Monday, January 09, 2006

Thoughts on being 100% "Out"...

I am out of the closet.

That is a broad statement that can be acurate and also not acurate based on who you are around and who you are talking to. I mean, my parents know, my siblings know (even though I haven't told some of them I know that they know), all of my co-workers all know in both jobs that I have here and in NY, and all of my friends that I see on a regular basis all know.

Again I say... I am out.


I then need to look at it from another perspective.

My Grandparents don't know that I am out. I think that maybe my parents have told them but I have never and so that just leaves them to live in denial and at family gatherings push for their little idea of what a good home life should be. i.e. I should get married and go back to church etc...

Some of my friends don't know that I am Gay. Like my friend that I just told you about in the Dipstick post, she doesn't have any clue that I am out.

And then there is the attitude that I have about it that changes whenever I am around others. For example, I never talk about it with my parents. They don't ask and I don't tell. Not that I think that they will shun me now, but I don't like rubbing it into their faces. They, and the rest of society think that it is somehow their fault and I don't like that idea so I don't rub it in.

And I have the same attitude with my job in Utah. I don't check on websites that might offend someone at work just because it has a Gay content and I don't talk about it at all.

I also am careful of who I tell about this website. I don't want some people on here in case they find the content offensive. Some people don't like seeing Nudity and others don't like seeing Gay content period.


Oh that I could be that out!!

I mean, not that I would do something like this... well ... maybe I would to have some fun, but I am not a very flambouyant person. I don't like to Flame all over people. I just wish that I could be myself in front of everyone I am around.

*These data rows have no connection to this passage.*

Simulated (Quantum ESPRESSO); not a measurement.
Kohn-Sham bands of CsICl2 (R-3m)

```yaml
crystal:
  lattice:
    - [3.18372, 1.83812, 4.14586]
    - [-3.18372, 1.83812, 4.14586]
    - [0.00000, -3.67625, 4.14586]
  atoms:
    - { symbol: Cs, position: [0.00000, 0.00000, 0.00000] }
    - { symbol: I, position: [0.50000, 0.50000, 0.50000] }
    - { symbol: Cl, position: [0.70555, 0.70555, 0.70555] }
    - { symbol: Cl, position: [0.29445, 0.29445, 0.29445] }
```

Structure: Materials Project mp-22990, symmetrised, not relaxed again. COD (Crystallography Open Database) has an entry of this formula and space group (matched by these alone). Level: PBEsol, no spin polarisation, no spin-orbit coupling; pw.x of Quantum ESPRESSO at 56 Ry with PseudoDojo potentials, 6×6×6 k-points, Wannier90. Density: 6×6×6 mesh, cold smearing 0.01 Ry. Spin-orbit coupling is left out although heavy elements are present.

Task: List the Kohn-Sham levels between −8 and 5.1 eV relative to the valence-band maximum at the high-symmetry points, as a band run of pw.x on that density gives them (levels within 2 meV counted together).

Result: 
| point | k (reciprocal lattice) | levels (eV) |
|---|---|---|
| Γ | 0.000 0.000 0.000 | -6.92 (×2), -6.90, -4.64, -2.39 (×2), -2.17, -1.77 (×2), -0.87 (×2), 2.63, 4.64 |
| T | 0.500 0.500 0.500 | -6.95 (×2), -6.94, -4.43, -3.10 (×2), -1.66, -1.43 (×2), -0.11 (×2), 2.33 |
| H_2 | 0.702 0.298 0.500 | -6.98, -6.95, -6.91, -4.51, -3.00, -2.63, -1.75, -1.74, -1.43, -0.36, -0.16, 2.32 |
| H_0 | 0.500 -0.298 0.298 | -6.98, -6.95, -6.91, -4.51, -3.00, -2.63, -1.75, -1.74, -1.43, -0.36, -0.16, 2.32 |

I know that this is a choice of mine. No one is making me choose to act different. And so I should just buck up and live with my choices until I choose to change.

I just think that it is interesting that there isn't a finish line. I will always have to Choose to come out again and again, everytime I meet someone. There will probably never be a time in my life where people will just know and accept when they meet me and so that leaves room for me to Curve my actions and words to hide and let them be in denial.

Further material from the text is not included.